America is a country that pretends to be obsessed with pussy but which is really obsessed with cock. And by “America” I mean American men, for whom penis size is the only unit of measure in which average really means below average. (Would that the national work ethic be so demanding.) I’ll even go out on a phallic limb and suggest that even gay men, in the main, don’t obsess about cock as much as the heterosexual American male… his cock, his buddy’s cock, his enemy’s cock, length, girth, frequency of usage, the whole 9 yards. Culturally and socially, we’re unable to own up to this preoccupation and so penis envy is sublimated in a number of ways… big guns, big cars, explosions, space ships (say what you will about George Lucas but at least he changed up the phalocentric Flash Gordon design of the average starcruiser; the Millennium Falcon looks like a pack of birth control pills). If men were allowed or required by law to hang their genitals outside of their trousers, Hummer sales would drop dramatically, making it plain that you’ve either got it or you don’t.

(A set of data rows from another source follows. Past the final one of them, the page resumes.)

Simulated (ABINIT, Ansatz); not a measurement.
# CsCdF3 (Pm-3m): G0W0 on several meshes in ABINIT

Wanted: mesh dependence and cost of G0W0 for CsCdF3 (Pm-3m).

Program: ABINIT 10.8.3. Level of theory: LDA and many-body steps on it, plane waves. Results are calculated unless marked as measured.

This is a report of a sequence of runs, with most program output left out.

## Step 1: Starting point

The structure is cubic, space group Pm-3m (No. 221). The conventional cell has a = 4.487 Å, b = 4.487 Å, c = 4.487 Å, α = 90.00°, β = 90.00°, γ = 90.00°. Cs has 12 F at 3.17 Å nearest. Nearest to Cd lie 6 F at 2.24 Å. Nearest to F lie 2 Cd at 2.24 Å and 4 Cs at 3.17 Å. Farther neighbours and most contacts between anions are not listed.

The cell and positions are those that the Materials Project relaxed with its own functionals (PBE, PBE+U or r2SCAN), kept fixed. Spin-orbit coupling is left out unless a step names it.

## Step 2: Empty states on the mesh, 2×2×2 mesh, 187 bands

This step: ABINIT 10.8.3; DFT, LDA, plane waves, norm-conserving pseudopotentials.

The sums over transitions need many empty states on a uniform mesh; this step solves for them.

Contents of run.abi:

Every now and again a Hollywood actor flashes his hardware – Richard Gere in BREATHLESS (1983), Bruce Willis in THE COLOR OF NIGHT (1994), Harvey Keitel in THE BAD LIEUTENANT (1992) and THE PIANO (1993), Kevin Bacon in WILD THINGS (1998) – and it becomes nine days wonder for about a week. Tracking the elusive specter of the male pecker in films, The New York Times noted in 2004 that “scenes with full-frontal male nudity usually can be timed with a stopwatch while those with nude women can be measured with a sundial.” The reasoning seems to be that the size of a particular leading man’s genitals or lack thereof might have some small impact on his marketability. Would we not have followed Duke Wayne to THE SANDS OF IWO JIMA (1949) if he’d been hung like a cashew? I’d hate to think so, but it’s probably true. We're shallow like that. The only size rumors I’ve ever heard in regard to specific Hollywood icons concerned Milton Berle and Roddy McDowall. What the hell happened to that buddy movie.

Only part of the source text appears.